Not to be confused with maple syrup, birch syrup has a distinctive savory-sweet flavor profile that can add a layer of complexity to sauces, desserts, or even drinks.
Birch syrup is primarily produced in low-temperature areas with an abundance of birch trees such as Alaska, Russia, and Canada. Due to the difficult production process, birch syrup is not as widely available as other natural sweeteners. But as its popularity and demand continue to grow in the culinary world and beyond, local syrup makers are finding better ways to harvest and produce this unique ingredient.
Though similar in name, birch syrup is markedly different from maple syrup in terms of flavor. More specifically, birch syrup is not as sweet and has a notable savory undertone with hints of citrus. Some people describe the taste as similar to balsamic vinegar or molasses.
The taste of birch syrup also depends largely on the conditions of the tree it came from. The season, weather, location, and species of birch tree all have an effect on the final flavor. These variations in the flavor of birch syrup can range from metallic to floral.

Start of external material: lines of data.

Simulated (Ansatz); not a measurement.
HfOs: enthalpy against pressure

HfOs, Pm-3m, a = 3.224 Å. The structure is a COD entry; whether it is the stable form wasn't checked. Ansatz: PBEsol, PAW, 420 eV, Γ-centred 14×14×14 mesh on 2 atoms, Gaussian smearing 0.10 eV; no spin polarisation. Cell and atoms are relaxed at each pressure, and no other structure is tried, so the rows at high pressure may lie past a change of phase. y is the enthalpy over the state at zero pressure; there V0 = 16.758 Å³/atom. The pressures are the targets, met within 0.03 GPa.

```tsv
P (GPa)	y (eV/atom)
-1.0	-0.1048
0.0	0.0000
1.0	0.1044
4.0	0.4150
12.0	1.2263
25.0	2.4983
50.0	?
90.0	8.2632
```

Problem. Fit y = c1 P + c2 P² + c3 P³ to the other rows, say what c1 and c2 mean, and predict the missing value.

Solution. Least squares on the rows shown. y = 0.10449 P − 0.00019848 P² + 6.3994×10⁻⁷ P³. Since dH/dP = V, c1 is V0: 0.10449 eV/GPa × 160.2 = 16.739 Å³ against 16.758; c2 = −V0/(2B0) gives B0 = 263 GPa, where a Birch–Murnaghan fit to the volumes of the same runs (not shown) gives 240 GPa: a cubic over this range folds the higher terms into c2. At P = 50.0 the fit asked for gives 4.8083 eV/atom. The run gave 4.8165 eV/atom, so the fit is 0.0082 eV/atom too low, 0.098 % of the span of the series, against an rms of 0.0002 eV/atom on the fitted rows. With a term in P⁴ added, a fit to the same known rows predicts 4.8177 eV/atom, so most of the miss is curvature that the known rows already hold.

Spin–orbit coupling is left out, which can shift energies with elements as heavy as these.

Birch syrup is made by tapping birch trees for their sap, then using evaporation to reduce the sap into syrup. Because birch sap has considerably more glucose and fructose than sucrose, it takes twice as much sap to make the syrup compared to maple sap. Commercial birch syrup producers also use reverse osmosis machines to reduce the boiling time and yield a milder and more appealing flavor in the syrup.
Birch syrup is not an ideal substitute for honey or maple syrup in pancakes but, instead, it lends its distinctive balance of flavors to a variety of both savory and sweet applications. When using birch syrup for savory dishes, such as in a glaze for meats or in a dressing for salad, you can use it in much the same way as you would balsamic vinegar. It also works wonderfully in desserts and cocktails. The hint of savoriness that birch syrup brings creates complex flavor profiles when combined with classics such as vanilla ice cream or bourbon.